Harvard scientists accused of politicizing research

WILLIE SOON, a Harvard scientist and the author of a controversial study denying that there has been global warming in the 20th century, shows data defending his research yesterday.
WILLIE SOON, a Harvard scientist and the author of a controversial study denying that there has been global warming in the 20th century, shows data defending his research yesterday.
By Irene Sanchez, Contributing Writer

A study by two Harvard researchers quietly published last January in a small research journal has set off a political storm that has led to debate on the senate floor and internal wrangling at the Environmental Protection Agency (EPA).

The study, co-authored by two scientists at the Harvard-Smithsonian Center for Astrophysics, concluded that the 20th century has been neither the warmest century of the past millennium nor the one with the most extreme weather.

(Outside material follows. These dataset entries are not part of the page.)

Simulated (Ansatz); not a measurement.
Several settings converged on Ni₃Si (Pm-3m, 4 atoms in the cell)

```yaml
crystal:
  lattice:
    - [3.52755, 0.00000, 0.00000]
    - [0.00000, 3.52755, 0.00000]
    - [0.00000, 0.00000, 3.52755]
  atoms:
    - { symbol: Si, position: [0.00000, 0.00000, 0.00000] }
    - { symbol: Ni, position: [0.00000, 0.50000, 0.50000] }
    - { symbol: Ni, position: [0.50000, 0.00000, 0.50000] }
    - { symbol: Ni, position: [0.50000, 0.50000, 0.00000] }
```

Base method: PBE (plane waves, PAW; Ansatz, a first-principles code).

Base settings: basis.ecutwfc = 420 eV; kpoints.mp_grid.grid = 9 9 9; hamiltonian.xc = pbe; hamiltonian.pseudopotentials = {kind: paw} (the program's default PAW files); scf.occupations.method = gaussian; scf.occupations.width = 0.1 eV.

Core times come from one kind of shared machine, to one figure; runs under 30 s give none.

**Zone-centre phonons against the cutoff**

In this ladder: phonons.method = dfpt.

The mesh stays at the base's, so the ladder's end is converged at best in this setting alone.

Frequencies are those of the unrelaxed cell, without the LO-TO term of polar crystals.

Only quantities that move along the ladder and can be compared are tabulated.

Disbelievers in global warming—the widely-accepted scientific theory that the earth has grown incrementally hotter over the past century, in large part due to pollution—have used the study to bolster their case.

But a large number of scientists have criticized the study’s methods and pointed to ties between the oil industry and the study’s authors, Willie Soon and Sallie Baliunas.

Approximately 5 percent of the study’s funding—about $53,000 in all—came from the American Petroleum Institute, the gas and oil industry’s main trade organization.

Both Soon and Baliunas are paid consultants for the George C. Marshall Institute, a Washington non-profit organization that opposes limits on carbon dioxide emissions.

Four editors have resigned from Climate Research, the small journal that initially published the study. According to The New York Times, even the publisher of the journal, Otto Kinne, has criticized the study.

“I have not stood behind the paper by Soon and Baliunas,” Kinne said, according to the Times. “Indeed: the reviewers failed to detect methodological flaws.”

But despite wide debate in the scientific world over the study’s legitimacy, the research has become a hot document in Washington.

According to internal EPA documents leaked to the national media, the Bush administration tried to include references to the study in the agency’s report on the state of the environment.

To block this move, EPA staffers deleted the global warming section from its report.

The research also caught the eye of Senator James Inhofe, R-Okla., who chairs the Senate Environment and Public Works Committee, which copied and distributed the work.

He called for a hearing in late July to debate the issue, and praised the study’s findings in his opening remarks.

“The 1,000-year climate study that the Harvard-Smithsonian Center for Astrophysics has compiled is a powerful, new work of science.  It has received much attention, and rightfully so,” Inhofe said. “The powerful new findings of this most comprehensive of studies shiver the timbers of the adrift Chicken Little crowd.”

Professor Michael Mann of the University of Virginia, who testified before the Senate Committee, denounced the study in an interview yesterday.

“Serious scientists will tell you over and over again that this was a deeply flawed study that should never have been published,” Mann said. “Scientifically this study was considered not even worthy of a response. But because it was used politically, to justify policy changes in the administration, people in my field felt they had to speak out.”

Harvard professors have also criticized the report.

“My impression is that the critics are right,” said John Holdren, Heinz professor of environmental policy at the Kennedy School of Government. “It’s unfortunate that so much attention is paid to a flawed analysis, but that’s what happens when something happens to support the political climate in Washington.”

Professor Daniel Schrag of the Department of Earth and Planetary Sciences said that he did not think Soon and Baliunas’ approach to finding a global average temperature was as honest as other approaches.

“The bottom line is that this paper is suggesting that the unusually warm weather we’ve been having for the last 100 years is part of natural variability,” he said. “We have observations to show that that’s not the case.”

The Harvard-Smithsonian Center for Astrophysics’s director was on vacation and could not be reached.

Soon would only discuss the science—not the politics—of the report for this article.

But he did defend his scientific position.

“I don’t want to say any harsh words,” Soon said. “I just say this: the key point is to encourage more research.”